LIMA, Ohio - President Bush swooped Thursday into the home state of a fellow Republican who refuses to go along with his drive for more than a half-trillion dollars in new tax cuts, deriding supporters of a "little bitty tax relief package."
In a two-city swing through politically strategic Ohio, Bush toured the plant that makes the Abrams M1A2 tank, the workhorse of mobile forces that fought in Iraq. He devoted a second speech of the day to touting progress in bringing self-government and security to the Iraqi people in the wake of the ousted Saddam Hussein regime.
"Iraq must be democratic," Bush told a boisterous crowd of plant workers. "One thing is certain, we will not impose a government on Iraq."
By fusing the economy and national security in one trip, Bush mirrored the formula he has employed in other recent trips and foreshadowed his re-election strategy.
Democrats, meanwhile, previewed their own election strategy against Bush: Back the president on national security but sharply question his economic plan.
Bush used the first stop of his ninth trip to Ohio to lean on Sen. George Voinovich, a Republican from that state who along with Maine Republican Sen. Olympia Snowe has refused to support tax reductions of more than $350 billion over a decade.
"It's important that Washington respond to some of the problems we face," Bush said on the shop floor of a ball-bearing factory in North Canton. "For the sake of our country, for the sake of the workers of America, Congress needs to pass this jobs growth package soon."
Voinovich says he won't yield to a pressure tactic that seemed to work last time Bush was selling a tax cut. Bush visited Ohio in February 2001 to promote that year's $1.6 trillion proposal, and Voinovich - often skeptical about such cuts - announced his support a week later.
Voinovich spokesman Scott Milburn says Voinovich will not back any tax cut over $350 billion without reductions in spending, even in the face of Bush's trip to two Ohio cities.

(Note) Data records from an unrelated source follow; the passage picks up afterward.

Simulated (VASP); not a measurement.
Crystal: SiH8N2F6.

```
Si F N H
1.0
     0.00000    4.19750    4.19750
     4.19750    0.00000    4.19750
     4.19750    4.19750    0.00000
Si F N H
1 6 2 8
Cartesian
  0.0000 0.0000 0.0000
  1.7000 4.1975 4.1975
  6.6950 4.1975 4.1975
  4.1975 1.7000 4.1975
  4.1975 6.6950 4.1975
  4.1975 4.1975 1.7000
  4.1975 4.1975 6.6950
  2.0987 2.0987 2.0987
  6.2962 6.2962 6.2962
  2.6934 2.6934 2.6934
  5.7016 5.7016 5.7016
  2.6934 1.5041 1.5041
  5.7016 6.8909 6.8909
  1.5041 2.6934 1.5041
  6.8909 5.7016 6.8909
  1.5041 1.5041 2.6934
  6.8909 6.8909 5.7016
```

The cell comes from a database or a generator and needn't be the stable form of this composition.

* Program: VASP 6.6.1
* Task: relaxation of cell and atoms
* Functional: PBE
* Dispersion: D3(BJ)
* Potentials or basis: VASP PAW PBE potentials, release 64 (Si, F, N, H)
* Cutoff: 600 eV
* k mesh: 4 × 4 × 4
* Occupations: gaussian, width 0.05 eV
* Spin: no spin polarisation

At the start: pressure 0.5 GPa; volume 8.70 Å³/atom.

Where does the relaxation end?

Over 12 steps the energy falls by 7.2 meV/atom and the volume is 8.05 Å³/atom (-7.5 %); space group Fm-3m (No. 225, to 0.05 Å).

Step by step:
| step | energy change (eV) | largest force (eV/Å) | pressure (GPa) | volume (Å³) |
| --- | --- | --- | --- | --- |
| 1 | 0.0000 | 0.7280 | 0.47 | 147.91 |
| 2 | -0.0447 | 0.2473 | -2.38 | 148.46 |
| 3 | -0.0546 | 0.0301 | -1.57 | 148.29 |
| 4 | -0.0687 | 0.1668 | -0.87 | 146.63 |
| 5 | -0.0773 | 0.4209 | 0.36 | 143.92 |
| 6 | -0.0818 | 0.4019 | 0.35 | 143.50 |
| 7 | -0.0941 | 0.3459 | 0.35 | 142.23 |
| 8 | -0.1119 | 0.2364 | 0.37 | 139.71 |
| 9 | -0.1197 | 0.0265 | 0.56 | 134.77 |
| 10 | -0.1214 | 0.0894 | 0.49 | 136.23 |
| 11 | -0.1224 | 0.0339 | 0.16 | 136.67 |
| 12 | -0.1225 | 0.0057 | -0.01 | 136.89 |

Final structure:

First in the receiving line, Voinovich applauded as Bush walked down the steps of Air Force One in Dayton. Bush grabbed the lawmaker's hand and shook it as the pair chatted for about five seconds, both smiling. As the president made his way to the next person in the receiving line, the senator patted Bush on the shoulder.
Later, Voinovich told a reporter the two did not talk specifically about the tax plan.
"We agree on the stimulus package," Voinovich said, trying to play down his differences with the popular president.
"I think he knows where I'm at," the senator added. "I think the economy needs a shot in the arm. I just don't want to shoot the deficit in the foot."
Without mentioning Voinovich by name, Bush took him and other opponents to task for agreeing that some tax cuts are OK but not the amount the president says is necessary to kick-start the lagging economy.
Speaking at a North Canton company owned by longtime heavyweight GOP donor W.R. Timken Jr. - and at a private roundtable beforehand with workers and other small business owners - Bush pushed his plan for at least $550 billion in tax cuts over a decade.
"Some in Congress say the plan is too big," the president said. "It seems like to me they might have some explaining to do. If they agree that tax relief creates jobs, then why are they for a little bitty tax relief package? If they believe tax relief is important for job creation, they ought to join us."
Voinovich himself was absent from both events, something Bush seemed aware of as he noted "we got a lot of people showing up today" and ticked off a long list of local and congressional politicos in the audience that didn't include the Ohio Republican senator.
Aides said the senator had scheduling conflicts.
At the Army tank plant in Lima, Bush scrambled atop and down from a mighty Abrams tank during a tour of the plant. In his remarks, he thanked the workers for assembling the best weaponry "in the history of warfare."
Bush plans to wrap up the war in a major address after war commander Gen. Tommy Franks tells him that hostilities are over - a recommendation the White House plans to receive in the next few days. Bush's address could come as early as next week, said several White House officials.
They are considering venues inside the White House as well as on the road. A more formal address to Congress, proposed by some Republicans with close ties to Bush, is not as likely.
Separately, Bush plans to travel to Dearborn, Mich., on Monday to discuss the future of a newly liberated Iraq. The Detroit suburb is home to one of the nation's largest Arab communities. Like Ohio, Michigan is an important state for Bush politically.
On Thursday, however, Bush almost slipped and made the war-ending declaration ahead of schedule. "Now we have finished a war - in the process of finishing a war - in Iraq," he said.